Item 42254285

karmarepellent • 2 months ago

In theory: absolutely. This is just anecdata and you are welcome to challenge me on it, but I have never had a problem upgrading Kubernetes itself. As long as you trail one version behind the latest to ensure critical bugs are fixed before you risk to run into them yourself, I think you are good.

Edit: To expand on it a little bit. I think there is always a real, theoretical risk that must be taken into account when you design your infrastructure. But when experience tells you that accounting for this potential risk may not be worth it in practice, you might get away with discarding it and keeping your infra lean. (Yes, I am starting to sweat just writing this).

mst • 2 months ago

"I am cutting this corner because I absolutely cannot make a business case I believe in for doing it the hard (but more correct) way but believe me I am still going to be low key paranoid about it indefinitely" is an experience that I think a lot of us can relate to.

I've actually asked for a task to be reassigned to somebody else before now on the grounds that I knew it deserved to be done the simple way but could not for the life of me bring myself to implement that.

(the trick is to find a colleague with a task you *can* do that they hate more and arrange a mutually beneficial swap)

1 reply

karmarepellent • 2 months ago

Actually I think the trick is to change ones own perspective on these things. Regardless of how many redundancies and how many 9's of availability your system theoretically achieves, there is always stuff that can go wrong for a variety of reasons. If things go wrong, I am faster at fixing a not-so-complex system than the more complex system that should, in theory, be more robust.

Also I have yet to experience that an outage of any kind had any negative consequences for me personally. As long as you stand by the decisions you made in the past and show a path forward, people (even the higher-ups) are going to respect that.

Anticipating every possible issue that might or might not occur during the lifetime of an application just leads to over-engineering.

I think rationalizing it a little bit may also help with the paranoia.
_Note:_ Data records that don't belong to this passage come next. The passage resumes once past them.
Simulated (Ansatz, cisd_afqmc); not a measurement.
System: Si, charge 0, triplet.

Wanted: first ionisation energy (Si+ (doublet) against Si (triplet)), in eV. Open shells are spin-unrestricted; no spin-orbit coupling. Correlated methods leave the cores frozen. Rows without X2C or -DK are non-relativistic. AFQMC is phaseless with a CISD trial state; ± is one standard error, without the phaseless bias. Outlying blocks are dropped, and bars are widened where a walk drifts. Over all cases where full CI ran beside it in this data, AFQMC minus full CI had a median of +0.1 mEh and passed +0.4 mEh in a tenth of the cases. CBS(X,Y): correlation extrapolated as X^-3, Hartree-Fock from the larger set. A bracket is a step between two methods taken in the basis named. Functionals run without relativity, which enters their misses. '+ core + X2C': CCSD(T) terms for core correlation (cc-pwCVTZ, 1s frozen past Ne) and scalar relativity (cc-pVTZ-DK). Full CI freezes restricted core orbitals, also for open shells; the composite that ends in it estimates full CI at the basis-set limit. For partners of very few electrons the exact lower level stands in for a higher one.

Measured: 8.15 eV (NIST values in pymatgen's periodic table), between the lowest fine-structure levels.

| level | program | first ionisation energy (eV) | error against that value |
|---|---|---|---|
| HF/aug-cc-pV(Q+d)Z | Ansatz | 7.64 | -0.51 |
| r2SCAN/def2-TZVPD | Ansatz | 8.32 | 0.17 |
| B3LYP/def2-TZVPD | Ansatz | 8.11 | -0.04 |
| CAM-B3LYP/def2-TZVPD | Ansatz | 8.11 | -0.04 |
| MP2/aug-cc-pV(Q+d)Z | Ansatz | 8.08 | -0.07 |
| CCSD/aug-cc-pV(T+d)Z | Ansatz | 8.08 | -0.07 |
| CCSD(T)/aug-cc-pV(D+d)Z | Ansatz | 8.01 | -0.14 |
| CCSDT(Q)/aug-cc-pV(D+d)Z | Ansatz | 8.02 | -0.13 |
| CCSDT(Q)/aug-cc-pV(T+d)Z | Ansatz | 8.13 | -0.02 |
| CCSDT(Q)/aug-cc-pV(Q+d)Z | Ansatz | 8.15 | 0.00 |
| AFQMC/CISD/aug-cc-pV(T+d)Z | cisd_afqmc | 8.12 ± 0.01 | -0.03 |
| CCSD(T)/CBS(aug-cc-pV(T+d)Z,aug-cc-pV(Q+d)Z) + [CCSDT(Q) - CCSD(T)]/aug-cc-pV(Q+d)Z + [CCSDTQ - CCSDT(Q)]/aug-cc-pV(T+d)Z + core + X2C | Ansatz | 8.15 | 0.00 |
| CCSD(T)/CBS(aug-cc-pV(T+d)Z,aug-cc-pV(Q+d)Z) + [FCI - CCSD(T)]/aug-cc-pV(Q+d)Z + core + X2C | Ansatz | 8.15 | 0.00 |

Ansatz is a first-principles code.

pickle-wizard • 2 months ago

At my last job we had a Kubernetes upgrade go so wrong we ended up having to blow away the cluster and redeploy everything. Even a restore of the etcd backup didn't work. I couldn't tell you exactly what went wrong, as I wasn't the one that did the upgrade. I wasn't around of the RCA on this one. As the fallout was straw that broke the camels back, I ended up quitting to take a sabbatical.